Aerial view of Tata Steel Works, Jamshedpur

Review of Operations

Vietnam Projects

Vietnam is one of the fast growing economies in South East Asia with a GDP growth of 7-8% and an industrial growth rate of around 11%. The manufacturing sector share has grown from 28% in 1995 to 41% in 2008. Favourable demography, balanced economic policies coupled with investor-friendly incentives and the government’s initiatives to create infrastructure for projects, makes Vietnam a good investment destination.

The total steel consumption in Vietnam is around 10 mtpa while the crude steel production is 2.5 mtpa, the balance met through imports of semi products or finished goods. There is thus, a good opportunity for an integrated steel project.
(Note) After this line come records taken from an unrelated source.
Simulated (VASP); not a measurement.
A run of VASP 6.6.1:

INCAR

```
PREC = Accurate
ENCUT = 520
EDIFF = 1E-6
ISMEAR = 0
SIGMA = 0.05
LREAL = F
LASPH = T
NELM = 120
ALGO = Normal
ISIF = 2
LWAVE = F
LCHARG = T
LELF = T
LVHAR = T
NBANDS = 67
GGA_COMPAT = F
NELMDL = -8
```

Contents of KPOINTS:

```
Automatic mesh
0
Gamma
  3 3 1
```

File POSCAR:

Tata Steel signed an MOU with Vietnam Steel Corporation in 2007 to set up a steel mill. Subsequently, it signed a Joint Venture (JV) agreement with Vietnam Steel Corporation (VNSTEEL) and Vietnam Cement Industries (VICEM) for the proposed steel complex in Vietnam. Tata Steel will have a 65% stake in the JV. An application for the investment license has been submitted to the Vung Ang Economic Zone.

The JV is also in the process of finalising the port-based land for the 3 phases of the steel complex and township.

Tata Steel will also take a 30% share in the nearby Thach Khe iron ore mine that is about 60 Kms from the steel project.

The Company has completed the feasibility study for the steel complex which will be developed in 3 phases. Tata Steel in co-operation with VNSTEEL and VICEM, has also completed the detailed project report for Phase 1 i.e. the cold rolling mill.